Friday, April 14, 2023 - 1:30pm

Penn Philosophy presents an international conference on Anscombe and Wittgenstein.
 
Speaker: Constantine Sandis (University of Hertfordshire)
Title: How to Move a Matchbox
Abstract: Wittgenstein’s remarks against telekinetic pictures of action contain the seeds of a constitutivist approach to agency that would influence both Anscombe’s and Melden’s distinct accounts of agents as truth-makers. I consider the extent to which such agential truth-making may count as causal before concluding that Wittgensteinian forms of constitutivism hold the key to unravelling the debate between agent-causalists and event-causalists about action.
 
Speaker: Peter Baumann (Swarthmore College)
Title: Anscombe, Wittgenstein and the First Person
Abstract: Starting in the 1930s, Ludwig Wittgenstein developed some unorthodox views about first person attributions of mental states like pain and of epistemic states like knowledge. His focus was on the use of whole sentences and not so much on the use of the word “I”. Much later, Elizabeth Anscombe came up with equally unorthodox views on the first person. In contrast to Wittgenstein, however, she focused on the use of the word “I” and much less on the use of first-person sentences. Despite some similarities, their views on the first person and the reasons behind them are quite different. Some of the problems their views face are more closely connected. This paper discusses some main aspects and problems of their views. [It ends with some brief remarks connecting Anscombe’s few remarks on Kripke’s Wittgenstein with Ullmann-Margalit’s thought-provoking take on a remark in Wittgenstein’s Zettel on retroactive intentions. > This bit might or might not be included in the talk!]
 
Speaker: Eylem Özaltun (Koç University)
Title: The author of Intention against Descartes on I-thoughts
Abstract: Anscombe’s “The First-Person” is ordinarily taken to be an elaboration of Wittgenstein’s views on the first-person pronoun in Blue Book and later in Investigations. Hence very little attention is directed at the details of Anscombe’s own text. In particular, the fact that the main opponent of her paper is Descartes is rarely mentioned. Even when it is mentioned, the specific way in which she argues against Descartes’ cogito argument is not used to clarify her own thesis. In this paper I focus on how Anscombe argues against Descartes. Anscombe ends “The First-Person” by marking an important difference between her and Descartes’ investigations of “I”: they consider different sets of I-thoughts. Anscombe considers I-thoughts relating to actions, postures, and movements, not the Cartesianly preferred thoughts such as “I am thinking about thinking”, “I hope, envy, desire…”, and so on. She says “My way is the opposite of Descartes’…what were most difficult for him are most easy for me.” I claim that this opposite way is only available to the author of Intention and marks an important difference of Anscombe’s treatment of the first-person thought from not only Descartes’ but also Wittgenstein’s. To argue for this claim, I show that in “The First Person” Anscombe is presupposing some of the controversial and puzzling results of her book Intention. This entails some interpretive burdens: we need to study both works together, and an interpretation of Intention must be sensitive to the way in which its central theses are put to use in “The First Person”. In particular, I show that if an agent’s non-observational knowledge of her own actions is not the immediate knowledge of what happens (a highly controversial interpretation of one of the central theses of Intention), I-thoughts relating to actions cannot provide the opposite way of Descartes’ in which Anscombe works towards a philosophical understanding of “I”
 
 
Speaker: Juliet Floyd (Boston University)

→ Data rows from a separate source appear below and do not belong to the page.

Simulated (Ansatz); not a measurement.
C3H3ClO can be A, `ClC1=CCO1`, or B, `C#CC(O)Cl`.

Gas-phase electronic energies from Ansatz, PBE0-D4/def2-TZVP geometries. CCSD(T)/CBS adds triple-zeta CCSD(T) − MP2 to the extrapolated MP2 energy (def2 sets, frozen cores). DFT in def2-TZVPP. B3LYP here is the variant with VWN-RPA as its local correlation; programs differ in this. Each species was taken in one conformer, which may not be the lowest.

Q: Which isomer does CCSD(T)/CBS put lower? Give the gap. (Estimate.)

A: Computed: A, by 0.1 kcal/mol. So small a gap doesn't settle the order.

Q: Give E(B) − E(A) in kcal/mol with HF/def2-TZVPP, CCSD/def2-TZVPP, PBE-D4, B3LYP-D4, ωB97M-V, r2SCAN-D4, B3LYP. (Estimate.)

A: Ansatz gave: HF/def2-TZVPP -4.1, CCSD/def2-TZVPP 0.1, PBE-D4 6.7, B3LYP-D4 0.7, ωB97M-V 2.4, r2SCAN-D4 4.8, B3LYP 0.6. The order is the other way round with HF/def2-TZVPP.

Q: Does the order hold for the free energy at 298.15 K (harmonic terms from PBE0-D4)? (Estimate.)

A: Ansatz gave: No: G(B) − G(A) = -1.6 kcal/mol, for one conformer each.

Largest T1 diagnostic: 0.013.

Title: Reworking Wittgenstein: Anscombe and Intention
Abstract: Anscombe’s Intention (1957) was composed against the backdrop of a great deal of history of philosophy, but most locally, with regard to her methods, she was responding both to J.L. Austin and, more significantly, to her long engagement with Wittgenstein.  This engagement included her auditing of Wittgenstein’s Lectures on Philosophical Psychology 1946-7, her translation, editing and study of the manuscripts of Philosophical Investigations (1st ed. 1953, “PI”) and Remarks on the Foundations of Mathematics (1st ed. 1957, “RFM”), and her work on the Tractatus, culminating in her masterful Introduction to Wittgenstein’s Tractatus (1959).  I am interested in how Anscombe’s responses to these writings shaped some of her work in Intention.  Anscombe picks and chooses what she wants develop, and what she wants to decline, illuminating new problems and questions along the way.  As she knew well, the composition of PI emerged through Wittgenstein’s thinking about rule-following in RFM I, and many problems Anscombe explores in her own way in Intention are drawn from and rework ideas broached in these remarks -- Kripke suggested as much in acknowledging Anscombe’s importance for his 1982 book on Wittgenstein and rule-following, which Anscombe reviewed twice. But Anscombe respected the “anthropological” turn in Wittgenstein more deeply than Kripke, and did not take Wittgenstein to have advocated a consensus-based, Humean sceptical “solution” to rule-following.  I want to see how this plays out in crucial parts of Intention.